Current concerns regarding global sea-level rise (GSLR) associated with anthropogenic warming of the atmosphere and oceans and its societal and physical impacts on the coastal areas have resulted in increased interest on past environmental changes recorded in coastal environments. In fact, GSLR is affecting coastal geomorphology, erosion, and most specially wetland loss (Leatherman, 2001, Nicholls, 2004). The GSLR rate for the last century has been estimated at 19 cm based on a number of high-quality tide gauge records (Bindoff et al., 2007, Church et al., 2004, Church and White, 2006), which is three times higher than the previous century (Jevrejeva et al., 2008). More recent estimates of GSLR about ~ 3 mm yr⁻¹ became available based on satellite altimetry data beginning in 1993 (Cabanes et al., 2001, Cazenave and Nerem, 2004, Leuliette et al., 2004) suggesting even a greater acceleration over the last decades. This sea-level rise acceleration is increasingly stressing coastal ecosystems (Church et al., 2008). Potentially, sea-level rise would: 1) increase salt water intrusion landward, producing salinification of coastal aquifers and affecting the species composition and the ecologic function of wetlands; 2) enhance tidal creek incision and beach erosion, potentially forcing a coastal retreat; and 3) increase the potential impact of future storms. Under this scenario, wetlands appear to be especially vulnerable to sea-level rise (Harvey and Woodroffe, 2008).

The study of regenerated wetlands over time in response to tidal inundation and sea-level rise can potentially provide key information of future trends of coastal evolution under the current climatic scenario of global warming and accelerating sea-level rise.

The southern Bay of Biscay (Fig. 1) is formed by rocky cliffs interrupted by small estuaries where salt marsh environments develop. During the last centuries these salt marsh ecosystems have been occupied initially with agricultural purposes and lately to support modern urban and industrial development. These human activities have provoked their destruction, size reduction or degradation of their environmental quality. Rivas and Cendrero (1991) concluded that human occupation of salt marshes and other intertidal areas can be considered as the main geomorphological process in the southern Bay of Biscay during the last two centuries. The first significative change took place at the beginning of the 18th century when the need for fertile land and malaria eradication were powerful reasons to drain salt marshes. Then, the Cambó Law of 1918 promoted additional desiccation of coastal wetlands based on their suspected insalubrity (Gogeascoechea and Juaristi, 1997). During the 1950s these reclaimed areas were abandoned due to rural migration to the cities, and the lack of dyke maintenance provoked the entrance of tidal, estuarine water and allowed their natural regeneration.

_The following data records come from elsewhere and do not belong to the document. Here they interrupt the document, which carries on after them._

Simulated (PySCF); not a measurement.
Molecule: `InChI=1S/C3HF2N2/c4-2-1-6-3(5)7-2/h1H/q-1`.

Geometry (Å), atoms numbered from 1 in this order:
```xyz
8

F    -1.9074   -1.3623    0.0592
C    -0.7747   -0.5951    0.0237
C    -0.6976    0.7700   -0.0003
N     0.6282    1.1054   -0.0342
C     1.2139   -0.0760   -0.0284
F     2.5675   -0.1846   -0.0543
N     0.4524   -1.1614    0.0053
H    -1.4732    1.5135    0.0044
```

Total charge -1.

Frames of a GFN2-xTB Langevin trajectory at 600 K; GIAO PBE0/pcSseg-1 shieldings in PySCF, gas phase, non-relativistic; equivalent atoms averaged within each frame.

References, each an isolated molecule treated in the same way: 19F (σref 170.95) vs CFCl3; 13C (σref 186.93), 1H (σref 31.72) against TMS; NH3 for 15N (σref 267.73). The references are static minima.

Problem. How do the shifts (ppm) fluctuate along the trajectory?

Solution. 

Natural, regenerated and still-reclaimed salt marshes represent around 65% of the whole estuarine area of the Urdaibai Biosphere Reserve. Consequently, an adequate scientific knowledge of the recent geological processes acting on these areas is of maximum importance to the correct management of this protected environment. This study uses a combined high-resolution microfaunal–geochemical approach to examine the recent history of salt marsh evolution and environmental regeneration in the Urdaibai estuary. The main aim of this work is the identification and assessment of natural versus anthropogenic processes in this area by means of benthic foraminifera and heavy metal contents from sediment cores collected from previously reclaimed salt marshes. ²¹⁰Pb and ¹³⁷Cs determinations have also been undertaken to provide a chronology for environmental changes recorded in the Urdaibai estuary salt marshes. The response of previously reclaimed areas to tidal inundation is of great interest in order to plan scientifically sound adaptation measures to face current sea-level rise. Cearreta et al. (2002) initiated the geological study of natural regeneration process of previously reclaimed areas in the Basque coast focused on the nearby Plentzia estuary, and Santín et al. (2009) studied the consequences of the reclamation and regeneration processes on the organic matter content of different salt marsh areas in the Urdaibai estuary. This joint microfaunal–geochemical approach is very cost effective and of wide applicability to all temperate coastal wetlands.